Schools rescue food to reduce hunger

January 5, 2019 GMT

La PORTE — Area elementary schools have begun collecting for a food rescue to help reduce hunger in La Porte.

The rescue is coordinated by Purdue Extension Nutrition Education Program, which works to improve the nutrition and health of those with limited resources. Through this program, leftover food from elementary school lunches is salvaged and distributed to local food pantries.

“Kids are required by law to take a certain number of items from the cafeteria, but they are not required to eat it,” Community Wellness Coordinator Caroline Arnett explained. “Milk, cheese and fruit are often tossed in the garbage and added to a landfill. This is a shame, as so many families in La Porte County need that nutrition!”


Arnett helps coordinate the rescues with local care agencies, some of which include the Pax Center and Salvation Army of La Porte.

On average, the program collects anywhere from 50 to 300 donated food items in four school buildings, of which most have a donation pick up two times a week.
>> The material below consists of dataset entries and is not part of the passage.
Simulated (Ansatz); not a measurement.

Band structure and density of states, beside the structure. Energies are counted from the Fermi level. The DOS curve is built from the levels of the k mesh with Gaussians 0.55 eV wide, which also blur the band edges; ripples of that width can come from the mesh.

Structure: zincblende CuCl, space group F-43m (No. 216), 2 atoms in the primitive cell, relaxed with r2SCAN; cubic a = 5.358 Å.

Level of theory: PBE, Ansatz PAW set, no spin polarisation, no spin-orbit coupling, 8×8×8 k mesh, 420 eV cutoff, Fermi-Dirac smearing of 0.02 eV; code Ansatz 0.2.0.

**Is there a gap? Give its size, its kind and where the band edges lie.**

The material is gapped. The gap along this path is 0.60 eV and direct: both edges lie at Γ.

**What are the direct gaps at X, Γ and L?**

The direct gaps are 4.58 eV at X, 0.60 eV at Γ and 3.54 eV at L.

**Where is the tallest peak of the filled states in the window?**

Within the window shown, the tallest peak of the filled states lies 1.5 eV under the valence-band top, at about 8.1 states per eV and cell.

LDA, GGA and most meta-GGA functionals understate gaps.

Arnett and her team approached La Porte’s elementary schools about taking up the collection of unopened food. School Child Nutrition Director Britney McCray got the ball rolling on implementing a collection operation within the school corporation.

“Chef McCray is the one who really makes this project sustainable,” Arnett said.

McCray’s system calls for only quality items to be made available for donation.

“Before implementing the program, we reached out to the local La Porte County Health Department for their guidance regarding food donations. They responded by saying that if an item is unopened and temperature controlled within a reasonable time (approximately one half hour) after being placed in a container, the food can be donated to a charitable entity. Shared food items should only be prepackaged, sealed, and unopened food items. Examples include PB&J sandwiches, yogurt, milk, string cheese, graham crackers, bananas, oranges, factory sealed cupped fruit,” McCray explained.

All of the participating school’s lunch workers and supervisors have implemented the Health Department approved system and use different methods for collecting.

McCray described the collection process, “the items are unopened, which allows us to collect and donate to organizations in need. Most of the buildings have a cart or table specifically used for collecting the food items. The students place their donated items on the cart before discarding their trash and retiring their tray to the dish washer. Other buildings have their students place their donated items in the center of their table. Once the students are dismissed an aide collects the donated items. In between meal periods my staff retrieves the donated items and places the temperature sensitive food under refrigeration in storage containers.”


Arnett has ambitions to set up food collections anywhere that unused food exists in La Porte County.

“It’s not just elementary schools that can be involved with food rescues, it’s any organization that has extra food going in the trash,” Arnett said. “There is a lot of good food being tossed in La Porte County, and I’d love to help make connections between agencies to end food waste!”